Overwhelmed staff closes renter hotline; rent strikers allege retaliatory evictions ahead
4 min readfrom Springfield Eugene Tenant Association, Eugene Housing and Neighborhood Defense, and staff reports
With Eugene experiencing a surge in renter evictions, a local nonprofit announced that its renter hotline would temporarily close as of Aug. 8, as one previously-evicted Eugene tenant launched an organized rent strike.
The Springfield Eugene Tenant Association said it hopes to restore full service to its renter hotline as quickly as possible.
Callers on Aug. 8 to the renter hotline, 541-972-3715, hear a recorded message that states, “We are not able to respond back to any calls at this time.”
“Due to a large influx of calls and our hotline being understaffed, we have made the difficult decision to temporarily close our hotline,” SETA Executive Director Tim Morris said in a media release.

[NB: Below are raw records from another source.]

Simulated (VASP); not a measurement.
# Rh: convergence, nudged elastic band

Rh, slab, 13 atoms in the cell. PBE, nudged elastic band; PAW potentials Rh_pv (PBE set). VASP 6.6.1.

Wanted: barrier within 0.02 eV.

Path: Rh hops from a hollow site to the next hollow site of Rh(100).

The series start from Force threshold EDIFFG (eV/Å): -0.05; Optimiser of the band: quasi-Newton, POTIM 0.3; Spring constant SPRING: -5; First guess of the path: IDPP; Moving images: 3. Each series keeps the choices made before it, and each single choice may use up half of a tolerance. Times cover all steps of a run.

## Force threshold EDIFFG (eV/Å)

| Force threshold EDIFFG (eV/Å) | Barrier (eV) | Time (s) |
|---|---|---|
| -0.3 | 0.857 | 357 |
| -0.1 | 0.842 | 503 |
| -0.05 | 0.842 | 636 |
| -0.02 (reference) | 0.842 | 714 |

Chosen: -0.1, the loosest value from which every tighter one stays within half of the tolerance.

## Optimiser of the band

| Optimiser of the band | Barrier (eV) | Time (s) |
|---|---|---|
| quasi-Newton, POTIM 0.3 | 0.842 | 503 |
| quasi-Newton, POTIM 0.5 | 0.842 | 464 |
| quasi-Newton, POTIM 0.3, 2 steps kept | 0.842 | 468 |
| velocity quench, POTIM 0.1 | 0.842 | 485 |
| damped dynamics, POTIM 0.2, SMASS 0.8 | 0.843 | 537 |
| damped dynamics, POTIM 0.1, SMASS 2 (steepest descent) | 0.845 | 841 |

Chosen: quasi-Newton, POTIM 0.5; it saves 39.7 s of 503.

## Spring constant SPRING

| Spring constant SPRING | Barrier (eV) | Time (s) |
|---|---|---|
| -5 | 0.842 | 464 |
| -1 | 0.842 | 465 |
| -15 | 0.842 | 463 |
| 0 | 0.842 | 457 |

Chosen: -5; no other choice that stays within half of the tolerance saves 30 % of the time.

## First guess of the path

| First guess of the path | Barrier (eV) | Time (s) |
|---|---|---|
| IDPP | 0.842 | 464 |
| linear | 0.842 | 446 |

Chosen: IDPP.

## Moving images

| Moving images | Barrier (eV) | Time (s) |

“This is not a decision we make lightly or without serious consideration,” he said. But the hotline has been “very understaffed for a little over a month,” and the temporary closure will allow current personnel to catch up “to the huge amount of calls we have received recently.”
“It is clear to us that attempting to operate our hotline as if we were at full capacity has been harmful to the health and well-being of our staff, which we take very seriously,” Tim said.
SETA directed clients with questions about renter rights or renter assistance to its online resource guides and to the White Bird Little Help Book. Renters currently being evicted or seeking renter assistance are directed to call 211.
Because the hotline has paused operation, SETA may not be able to provide complete eviction data for August. The importance of that data was highlighted during the July 24 Eugene City Council meeting.
Eugene City Councilor Mike Clark, a mortgage specialist in the local housing market, predicted that evictions would spike during the 30 days after passage of a renter protection package, right up until it becomes law.
He said he has been discussing the options facing property owners and investors with his clients and colleagues. To pencil out the new renter relocation assistance, he said, many landlords plan to evict their current tenants. This would give them the option to choose tenants under the new rules, convert the property to a short-term rental, or sell the property.
Councilor Clark also suggested that because SETA had advocated for the renter protection measures, the nonprofit should not also be providing the data used to evaluate those measures.
In response to Councilor Clark, Tim Morris replied by email: “SETA resolved, on average, 170 cases per month with tenants in the Lane County area. Our data is published by our hotline team that, by requirement, does not engage in advocacy on SETA’s behalf.
“Furthermore, we report our data on what renters are facing every day to the whole of the State of Oregon, including the City of Eugene. Eugene’s own staff has reported that one-third of renters living in our city are severely rent-burdened and the vacancy rate is so low that it is a direct and expedient cause of our homelessness crisis.
“From our perspective, only one person here is acting partisan to paint a narrative that is not a part of Eugene’s stark reality. We continue to be a part of the solution to homelessness prevention and are committed to working with our partners across the state to keep tenants safe, stable, and housed.”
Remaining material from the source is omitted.